Cannonballs and Honeycombs
Thomas C. Hales

5000 Cases

In some cases, the crude combinatorial bounds were not good enough. One case turned out to be far more intricate than the others, and it became the subject of Ferguson's thesis. The remaining 4999 or so planar graphs were analyzed individually. For each, there is a large-scale nonlinear optimization problem to be solved. Minimize F(p) subject to the constraint that the cluster be associated with the given planar graph. Nonlinear optimization problems of this size can be hopelessly difficult to solve rigorously. We might easily have come this close to a solution only to be thwarted in our attempts by nonlinearities. But a new observation carries us forward: the large-scale structure of the problem is linear and can be solved by linear programming methods.

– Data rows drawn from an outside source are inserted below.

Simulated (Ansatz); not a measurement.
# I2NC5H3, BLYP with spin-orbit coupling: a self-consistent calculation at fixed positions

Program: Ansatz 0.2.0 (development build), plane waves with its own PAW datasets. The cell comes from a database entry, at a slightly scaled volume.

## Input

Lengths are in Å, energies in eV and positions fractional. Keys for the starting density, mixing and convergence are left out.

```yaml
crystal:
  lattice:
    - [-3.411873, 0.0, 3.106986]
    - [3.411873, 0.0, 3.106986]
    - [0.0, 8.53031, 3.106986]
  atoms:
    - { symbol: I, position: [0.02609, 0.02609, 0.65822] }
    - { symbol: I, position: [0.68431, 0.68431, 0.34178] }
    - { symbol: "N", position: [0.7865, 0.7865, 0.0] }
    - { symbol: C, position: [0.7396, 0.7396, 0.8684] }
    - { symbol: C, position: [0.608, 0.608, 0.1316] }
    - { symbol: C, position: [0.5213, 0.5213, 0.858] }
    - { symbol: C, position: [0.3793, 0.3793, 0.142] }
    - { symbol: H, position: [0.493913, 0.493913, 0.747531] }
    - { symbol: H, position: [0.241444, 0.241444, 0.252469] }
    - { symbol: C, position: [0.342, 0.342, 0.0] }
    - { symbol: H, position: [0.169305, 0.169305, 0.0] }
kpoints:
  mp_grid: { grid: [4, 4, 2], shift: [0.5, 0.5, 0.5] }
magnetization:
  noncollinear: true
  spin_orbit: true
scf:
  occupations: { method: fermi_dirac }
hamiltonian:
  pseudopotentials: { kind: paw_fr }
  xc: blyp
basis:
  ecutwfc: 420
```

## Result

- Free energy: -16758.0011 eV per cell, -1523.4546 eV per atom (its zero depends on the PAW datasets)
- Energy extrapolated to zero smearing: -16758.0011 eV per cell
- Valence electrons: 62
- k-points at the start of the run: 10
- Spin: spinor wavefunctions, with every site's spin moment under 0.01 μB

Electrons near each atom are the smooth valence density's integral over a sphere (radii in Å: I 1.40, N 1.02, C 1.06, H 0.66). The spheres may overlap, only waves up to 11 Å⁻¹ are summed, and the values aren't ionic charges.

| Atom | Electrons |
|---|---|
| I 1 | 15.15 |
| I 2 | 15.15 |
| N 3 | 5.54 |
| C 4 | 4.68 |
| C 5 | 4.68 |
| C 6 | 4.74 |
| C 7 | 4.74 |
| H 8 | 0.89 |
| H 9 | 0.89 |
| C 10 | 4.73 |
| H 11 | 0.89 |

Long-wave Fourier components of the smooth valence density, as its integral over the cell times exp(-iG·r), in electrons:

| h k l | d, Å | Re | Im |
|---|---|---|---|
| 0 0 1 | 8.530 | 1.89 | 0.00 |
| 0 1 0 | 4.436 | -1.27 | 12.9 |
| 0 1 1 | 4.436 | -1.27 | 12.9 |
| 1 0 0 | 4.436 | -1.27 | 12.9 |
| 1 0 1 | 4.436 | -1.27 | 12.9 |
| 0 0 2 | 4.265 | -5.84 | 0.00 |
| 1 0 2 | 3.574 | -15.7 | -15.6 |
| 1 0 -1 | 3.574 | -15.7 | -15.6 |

The large-scale linearities of the problem can best be understood by turning back to the problem, solved by McLaughlin, of minimizing the volume of a truncated Voronoi cell. Here there is no correction term, $f=0$, and to further simplify, let assume that there is no truncation so that the full Voronoi cell lies inside a ball of radius $\sqrt{2}$ at the origin. We divide the Voronoi cell into simplices according to any convenient scheme. To fix our attention, here is one possibility. Drop a perpendicular from each face (at point on the face we will call $v$) to the center of the Voronoi cell. Drop a perpendicular from each edge (at a point $w$) of the face to $v$. The vertices of a simplex are the center of the Voronoi cell, the point $v$ on the face, the point $w$ on the edge of the face, and finally either endpoint of the edge. These simplices partition the Voronoi cell.

Instead of minimizing the volume of the Voronoi cell directly we can introduce variables $x_i$ representing the volumes of the individual simplices. We minimize the sum of the $x_i$ (which is certainly linear in $x_i$), subject to the constraint that the pieces fit together. The assembly constraints are all linear. There are constraints of the form $z=z'$ (which is linear in $z$ and $z'$), where $z$ is the length of an edge of a simplex, and $z'$ is the length of a matching edge of a second simplex that shares an edge with the first. There are constraints of the form $\alpha_1+\alpha_2+\cdots+\alpha_k=2\pi$ (linear in $\alpha_i$) that stipulate that the dihedral angles of the simplices around an internal edge should sum to $2\pi$, and there are similar linear constraints for edges that lie on a face of the Voronoi cell. The problem becomes a massive linear programming problem.

There is a flaw in this argument - there are unavoidable nonlinear constraints. The volumes $x_i$ and the dihedral angles $\alpha_i$ are nonlinear functions of the edge lengths of a simplex. Nevertheless, the large-scale structure of the problem is linear. The nonlinear relations are the relations that hold for a simplex in isolation. These nonlinearities involve a small number of variables and can be treated by computer according to the heuristic principle enunciated above that the computer can tell us whatever we want to know about a single simplex. In particular, the computer verifies inequalities between volumes, dihedral angles, and edge lengths that can be used as linear substitutes for the nonlinear relations.

If we now go back to the Kepler conjecture, so that the correction term $f$ is nonzero, the large-scale structure of the problem is still linear. In fact, the function $f$ is defined geometrically as a linear combination of volumes. Knowing that linear programs would be an essential part of the proof, I was careful to choose a function $f$ adapted to that end. By breaking larger objects into smaller objects, we can express the minimization problem in terms of simple quantities such as areas of spherical triangles and volumes of simplices, subject to linear assembly constraints. All nonlinearities of the problem are confined to a small number of variables.